Even though I am on the editorial board of the Journal of Online Learning and Teaching (JOLT) I got the link to this article on podcasting from Stephen Downes. The authors look at a single geoscience class where lectures were supplemented by audio podcasts of the lectures being made available afterwards through the course management system.
They found that relatively few students made use of of the podcasts mostly because they didn't see the need to do so. When they did they did so because events such as a transportation strike meant that they had missed lectures. Although it is a small case study this confirms my suspicions that students don't listen to podcasts. In this case there also seemed to be a fairly high degree of confusion among the students about how they could access the recordings. A third of the students in the class didn't know that you could download the recordings either to a player or to a computer or flash drive.
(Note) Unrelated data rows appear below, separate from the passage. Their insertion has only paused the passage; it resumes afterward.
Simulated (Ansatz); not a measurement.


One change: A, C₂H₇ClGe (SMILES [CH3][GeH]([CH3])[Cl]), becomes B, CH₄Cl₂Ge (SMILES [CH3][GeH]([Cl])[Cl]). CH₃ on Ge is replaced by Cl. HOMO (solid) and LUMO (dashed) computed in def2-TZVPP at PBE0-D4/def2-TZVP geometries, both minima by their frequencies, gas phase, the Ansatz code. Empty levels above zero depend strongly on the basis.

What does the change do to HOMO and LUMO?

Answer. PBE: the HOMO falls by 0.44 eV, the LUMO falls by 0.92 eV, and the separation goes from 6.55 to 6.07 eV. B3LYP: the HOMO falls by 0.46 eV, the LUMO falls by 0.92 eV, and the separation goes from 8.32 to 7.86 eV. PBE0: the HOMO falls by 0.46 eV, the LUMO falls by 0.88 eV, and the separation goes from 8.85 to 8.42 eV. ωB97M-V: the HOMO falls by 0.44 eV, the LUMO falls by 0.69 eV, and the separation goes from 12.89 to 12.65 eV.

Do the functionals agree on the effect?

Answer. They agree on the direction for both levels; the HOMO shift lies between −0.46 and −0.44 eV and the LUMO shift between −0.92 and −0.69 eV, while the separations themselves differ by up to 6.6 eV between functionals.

In general terms I think that there is a real problem with using technologies like this simply as a delivery mechanism. It's ok as far as it goes and it does add to convenience but its certainly not innovative and doesn't do didley for student learning. If we really want to get serious about podcasting as an innovative and transformative medium (and maybe we don't) we need to explore creative ways to do it. This could include:
- Students creating podcasts themselves as a meaningful part of the curriculum
- Podcasts replacing lectures or simple content transmission (with seat time being used for more interactive activities)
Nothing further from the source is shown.